Spanish Bonds Advance Amid Political Game of `Ping Pong'

Updated on
  • Bond yields decline as Catalan leader delays independence call
  • Prime Minister Rajoy starts move to suspend Catalan government

Barclays' Fernandez Says Catalan Question Not Over

Spanish bonds rose after Catalan separatists rowed back from an immediate declaration of independence, making an economic crisis less likely.

Yields on the nation’s securities fell across the board after Catalan President Carles Puigdemont said that while he had a mandate for separation, he would seek talks with the government in Madrid in coming weeks. However, the hiatus in the tensions could be threatened by Spanish Prime Minister Mariano Rajoy’s move to initiate the process that could lead to the suspension of the rebellious regional government.

“The market has removed some of the risk premium,” Marc Ostwald, a strategist at ADM Investor Services International Ltd. in London, said in emailed comments. But, “this is a game of ping pong -- Rajoy is playing Puidgemont at his own tactics of deliberate provocation.”

The yield on the nation’s 10-year debt was down two basis points at 1.67 percent as of 12:13 p.m. in London, off an earlier low of 1.65 percent. The extra premium that investors demand to hold the nation’s debt over comparable bunds shrank four basis points to 121 basis points.

Simmering Tensions

Heightened rhetoric following the region’s illegal referendum on Oct. 1 have roiled Spain’s notes as separatists sought to clear a path for secession and the central government in Madrid refused to grant any leeway. Mass protests at the weekend and a spate of companies making moves to leave Catalonia in recent days have applied further pressure, boosting bonds.

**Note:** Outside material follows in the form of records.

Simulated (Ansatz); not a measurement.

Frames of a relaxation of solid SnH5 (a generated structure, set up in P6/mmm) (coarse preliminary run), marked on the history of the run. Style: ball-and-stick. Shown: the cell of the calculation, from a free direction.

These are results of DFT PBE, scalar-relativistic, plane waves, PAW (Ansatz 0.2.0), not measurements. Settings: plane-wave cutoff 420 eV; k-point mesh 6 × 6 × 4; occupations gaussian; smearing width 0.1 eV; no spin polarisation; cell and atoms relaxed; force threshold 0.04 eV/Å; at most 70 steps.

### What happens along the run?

Rajoy took the first necessary step toward possibly suspending the Catalan government under Article 155 of the Spanish Constitution Wednesday morning, by making a formal demand on Puigdemont’s government to explain whether it actually declared independence. Spain’s 10-year bonds pared some of their earlier gains but stayed higher.

“The Spanish market has rightly opened stronger in response to the climb-down from the Catalonia president which allows the market to price out some tail risk,” Peter Chatwell, head of European rates strategy at Mizuho International Plc, said in emailed comments. However, “this will probably not be a complete normalization as the political uncertainty is still elevated.”